Some three-quarters of the way through the book, Midwinter proposes a theory to explain why some people hear voices. It is his theory that psychosis is inextricably linked to self-awareness, and that it is the advent of self-awareness which created human beings. Early humans, he contends, heard voices as a matter of routine. In a speech given at his sanatorium, he outlines his theory:

… of how man, after he had learned language, had been able to conjure instructive voices in his head; and of how, after the invention of writing and under the influence of huge population upheavals, the ability to summon such voices had become rarer. (p 497)

This theory had been inspired by a number of things – not the least of which was Midwinter himself hearing voices when younger – but it was on an expedition to Africa that it began to gel:

But how could men without consciousness – a modern sense of time, and cause and other people – have done this? Picture your shepherd far away in the hills with no sense that he is a man, no idea of time in which he can visualise himself and his situation… How does he know he must keep tending his sheep? Why does he not forget what he is meant to do – as an ape would forget? Because under the anxiety of solitude, under the pressure of fear, he releases chemicals in his brain that cause not sweating palms, or racing heart, though perhaps those as well – but the voiced instructions of his king. He hallucinates a voice that tells him what to do. (p 450)

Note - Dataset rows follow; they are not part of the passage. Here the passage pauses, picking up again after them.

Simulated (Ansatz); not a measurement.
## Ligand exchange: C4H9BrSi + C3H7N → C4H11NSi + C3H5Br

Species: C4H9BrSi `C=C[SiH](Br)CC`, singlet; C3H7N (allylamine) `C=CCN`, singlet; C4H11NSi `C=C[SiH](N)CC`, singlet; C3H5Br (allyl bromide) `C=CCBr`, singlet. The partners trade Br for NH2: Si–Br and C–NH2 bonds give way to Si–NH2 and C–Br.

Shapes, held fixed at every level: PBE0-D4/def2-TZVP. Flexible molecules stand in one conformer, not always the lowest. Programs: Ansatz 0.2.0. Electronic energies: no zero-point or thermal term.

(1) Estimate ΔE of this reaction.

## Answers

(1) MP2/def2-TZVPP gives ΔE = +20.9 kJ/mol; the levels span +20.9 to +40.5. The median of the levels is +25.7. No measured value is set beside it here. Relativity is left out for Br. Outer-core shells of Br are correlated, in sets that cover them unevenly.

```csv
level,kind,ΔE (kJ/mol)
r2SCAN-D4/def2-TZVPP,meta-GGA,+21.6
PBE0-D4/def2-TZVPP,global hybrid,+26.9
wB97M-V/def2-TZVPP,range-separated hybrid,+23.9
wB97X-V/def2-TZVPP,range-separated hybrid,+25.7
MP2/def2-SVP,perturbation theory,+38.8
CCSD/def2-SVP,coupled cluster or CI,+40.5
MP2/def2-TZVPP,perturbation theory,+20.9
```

Midwinter contents that language was not a development of self-awareness, that self-awareness did not lead to civilisation; but that language and civilisation both came into being before humanity had consciousness. It was only the development of writing which led to self-awareness. He references a number of mythologies in proof – the Ancient Greeks in conversation with their gods, God speaking to Abraham in the Bible, and so on…

It’s not a conceit which sits well as the core of a realist novel. Nor is it one which really stands up all that well to scrutiny. It’s an interesting idea, certainly, but perhaps better suited to the sort of thought experiment for which science fiction is best suited. We know that writing developed in Mesopotamia around 8000 BCE. It has been estimated that Abraham lived around 1800 BCE, and the Greek pantheon has been traced back to sixth century BCE Greece. So writing had been around for several millennia before the examples Midwinter gives to demonstrate his thesis. And for those thousands of years, if his theory is correct, humanity had not been wholly self-aware…

It doesn’t really work. The weight of history stands against it. However, it would make for an interesting creation myth for a fantasy novel; or, perhaps, first contact could be the trigger from one state to the other for an alien race in a science fiction novel. Aliens of differing degrees, or variable degrees, of self-awareness have been used in sf before – in Peter Watt’s Blindsight, the aliens are not conscious; in the GDW role-playing game 2300AD, one of the alien races increased their intelligence from normally very low levels as their fight/flight reaction.

Having said all that, there’s perhaps an interesting idea to explore at the intersection of Midwinter’s theory and the City Burners. Between 1200 and 1150 BCE, the Late Bronze Age civilisations around the Eastern Mediterranean collapsed. From what little documentary evidence that has been found, raiders from the sea – known as the Sea Peoples or the City Burners – invaded a number of city-states and destroyed them, propelling civilisation back to illiteracy. Imagine if those Sea Peoples had been Midwinter’s unconscious humans, driven by the voices in their heads to destroy those civilisations who, through the widespread use of writing, could no longer hear the voices…

There’s a novel in there somewhere, if someone wants to write it.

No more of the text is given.